Welch Rarebit for breakfast started my day. Dick chose the traditional Welsh breakfast and you can see the mix of items included, black pudding too! We gave the black pudding another try and it was tasty. I know, I take back what I said a few days ago, this version was actually good. I give the Castle Hotel Head Chef Leigh Marshall kudos!
Conwy Castle was first on our agenda today. The castle is in ruins (no roof) so we wanted to visit as much of it as we could before the predicted rains started. I know I’ve repeated myself many times during this trip, saying that it is amazing to see such architecture that exists today built back in the 1200-1300’s even if it is in ruins.
A highlight for me was the bakehouse tower – oh how I would have loved to hear the conversations in that perfectly symmetrical tower back in the day, smelled the freshly baked breads and whatever else emerged from the deep brick ovens we would think of as pizza ovens today.
An amusing story about the great hall in the castle is if you were invited to dine with King Edward, it could be a dinner or death.
On one hand, you might be invited to enjoy a feast and it would be delightful. On the other hand, if you were summoned here by the constable of the castle he might take you behind the fireplace to the prison tower where there is a 12-foot drop into a dark dungeon. After hearing that, we decided to lunch outside the castle walls.

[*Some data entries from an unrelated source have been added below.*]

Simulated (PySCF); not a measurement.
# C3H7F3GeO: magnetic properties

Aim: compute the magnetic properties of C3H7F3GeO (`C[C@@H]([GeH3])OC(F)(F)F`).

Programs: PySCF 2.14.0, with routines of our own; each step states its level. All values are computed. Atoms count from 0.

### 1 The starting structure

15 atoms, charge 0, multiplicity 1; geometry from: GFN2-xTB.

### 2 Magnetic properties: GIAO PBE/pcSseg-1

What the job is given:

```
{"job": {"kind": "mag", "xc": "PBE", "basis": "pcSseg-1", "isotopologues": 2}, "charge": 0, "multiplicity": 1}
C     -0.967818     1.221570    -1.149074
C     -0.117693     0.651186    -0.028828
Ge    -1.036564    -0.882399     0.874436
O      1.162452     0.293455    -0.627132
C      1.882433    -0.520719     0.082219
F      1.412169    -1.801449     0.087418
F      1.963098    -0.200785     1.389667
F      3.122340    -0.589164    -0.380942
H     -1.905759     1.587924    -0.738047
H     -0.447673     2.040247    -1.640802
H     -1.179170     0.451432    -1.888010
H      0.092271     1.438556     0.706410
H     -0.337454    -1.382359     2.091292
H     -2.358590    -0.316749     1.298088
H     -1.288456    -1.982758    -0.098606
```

We ate at Love to Eat, a cute little breakfast & lunch restaurant. We decided to steer clear of the pubs today, trying to wean ourselves off in preparation for our return to the U.S. We had a delightful lunch. My pea soup was extraordinary. The taste of peas over here is remarkable! And when you order soup and sandwich, they give you a full sandwich. I’m just not used to all that food. Dick wimped out and had a cheeseburger. It was huge as well.
On the same street as our hotel were two ancient houses worthy of touring, Plas Mawr and Aberconwy House. Plas Mawr was built in the mid-1500s by Robert Wynn and his wife Dorothy. They were considered quite a wealthy family and flaunted it in a somewhat gaudy manner in some of the house (fireplaces and ceilings).
The house had large windows throughout which was unusual for the day because there were window taxes so most houses had very small windows if any. The windows were the size of small picture frames about 8X10. and the windows in this house were what we would consider normal size or even large by today’s standards.
There was a large room for making beer, wine and bread. It actually was quite smart because the beer and bread both used yeast so they shared the yeast between the two. The floors throughout the house were very uneven and rooms slanted quite a bit. But then, we had to remember when it was built.
I’ve got to say I’ve about climbed my last spiral staircase. My knees are pleading with me. The Aberconwy House had somewhat regular stairs, yippee! It was very sparsely furnished and very small compared to the Plas Mawr, so no real photos to share. It was quite dark and the photos would just not come out. The managers of the house try to keep it authentic, and in doing so, make it hard for visitors to capture any remembrance of the experience.
The one thing I learned is how they constructed the walls of the house. It was with a method called wattle and daub. Wattle and daub are a composite material made of sticks, soil, clay, and animal dung that kind of create a plaster. It was used in the historic days. Imagine the wonderful odors of the walls with the animal dung.
Well, I think we are about museumed and castled out now! And Dick says he is done being my “trip advisor”. ha ha.
I have an interview with Head Chef of the Castle Hotel, Leigh Marshall coming up and a few miscellaneous posts. Then we head for New York in a few days and home!